Day 14: Experience
So one option for what steers our hope is words: being told what to look for, what to expect. But do we only hope when people tell us what our options are? How does that line up with our lived experience? What if our actual lives don’t support what we’re being told? What happens then?
Some folks say that the OT hope was founded on the idea of God’s faithfulness. I struggle with the idea of OT God as faithful. Experiencing OT God sounds absolutely terrifying to me. I probably wouldn’t even survive. OT is harsh.
OT God does come back around eventually, but OT God also commits genocide; sends plagues; sanctions gruesome, horrible, violent war; and submits really good people to all manner of pain for no apparent reason (#Job). No one is safe. That was what it was like to experience OT God.
The divine violence in the OT is as universal as the flood and as particular as Lot’s wife. It is rampant. To me, it speaks more of moody melodrama and petulance than it does of faithfulness. Is that the lived experience that’s supposed to shape our hope? Do we just hope that everyone behaves and we dodge the bullet? That the violence passes quickly and we are on the right side of it? I’m just not sure about all of that.
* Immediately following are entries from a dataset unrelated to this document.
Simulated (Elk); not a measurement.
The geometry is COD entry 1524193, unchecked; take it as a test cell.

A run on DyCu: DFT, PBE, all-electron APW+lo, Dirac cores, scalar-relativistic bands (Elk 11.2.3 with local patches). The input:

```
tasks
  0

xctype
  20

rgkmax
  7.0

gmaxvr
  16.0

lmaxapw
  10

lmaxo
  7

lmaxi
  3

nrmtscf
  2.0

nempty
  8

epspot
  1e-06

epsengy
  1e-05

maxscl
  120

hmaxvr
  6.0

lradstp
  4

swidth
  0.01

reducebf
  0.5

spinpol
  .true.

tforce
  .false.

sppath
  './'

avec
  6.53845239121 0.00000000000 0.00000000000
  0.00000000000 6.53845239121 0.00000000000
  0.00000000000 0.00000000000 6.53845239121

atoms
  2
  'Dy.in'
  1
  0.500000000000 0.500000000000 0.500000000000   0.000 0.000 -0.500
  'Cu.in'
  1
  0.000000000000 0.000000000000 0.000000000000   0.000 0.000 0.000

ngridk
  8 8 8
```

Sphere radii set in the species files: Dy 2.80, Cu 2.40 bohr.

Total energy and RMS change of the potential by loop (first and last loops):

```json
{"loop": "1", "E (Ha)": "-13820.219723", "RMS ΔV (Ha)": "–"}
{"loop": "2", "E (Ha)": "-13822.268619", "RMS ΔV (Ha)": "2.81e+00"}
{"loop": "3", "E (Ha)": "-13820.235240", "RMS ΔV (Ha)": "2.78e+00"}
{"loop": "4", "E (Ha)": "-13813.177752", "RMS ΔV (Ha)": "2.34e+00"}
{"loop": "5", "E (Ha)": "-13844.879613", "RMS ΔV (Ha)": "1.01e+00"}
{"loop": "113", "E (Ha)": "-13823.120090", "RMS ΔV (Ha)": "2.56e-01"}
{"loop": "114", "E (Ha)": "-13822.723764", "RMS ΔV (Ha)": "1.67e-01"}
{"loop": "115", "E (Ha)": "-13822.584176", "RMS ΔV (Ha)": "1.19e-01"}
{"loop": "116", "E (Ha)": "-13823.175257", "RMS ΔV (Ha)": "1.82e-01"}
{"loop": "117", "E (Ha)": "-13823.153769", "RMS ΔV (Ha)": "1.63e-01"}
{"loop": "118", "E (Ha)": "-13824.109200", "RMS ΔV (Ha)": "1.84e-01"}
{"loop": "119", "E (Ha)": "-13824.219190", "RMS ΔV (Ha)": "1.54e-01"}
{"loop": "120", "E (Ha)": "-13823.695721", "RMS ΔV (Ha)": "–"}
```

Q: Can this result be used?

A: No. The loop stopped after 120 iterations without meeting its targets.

Now, a NT experience as a harbinger of hope might be a little easier for me to wrap my head around, particularly if you ever hung out with Jesus. While his words could be tough, it seems like the way he went through the world could lead you to believe that better things were possible. And his words were only tough if you were kind of self-impressed. I don’t think Jesus was much into self-impressed.
The thing about any lived experience is that it’s kind of all over the map. Some horror, some beauty. Maybe hope means that we point toward the beauty despite the experience of the horror. Maybe that’s the point.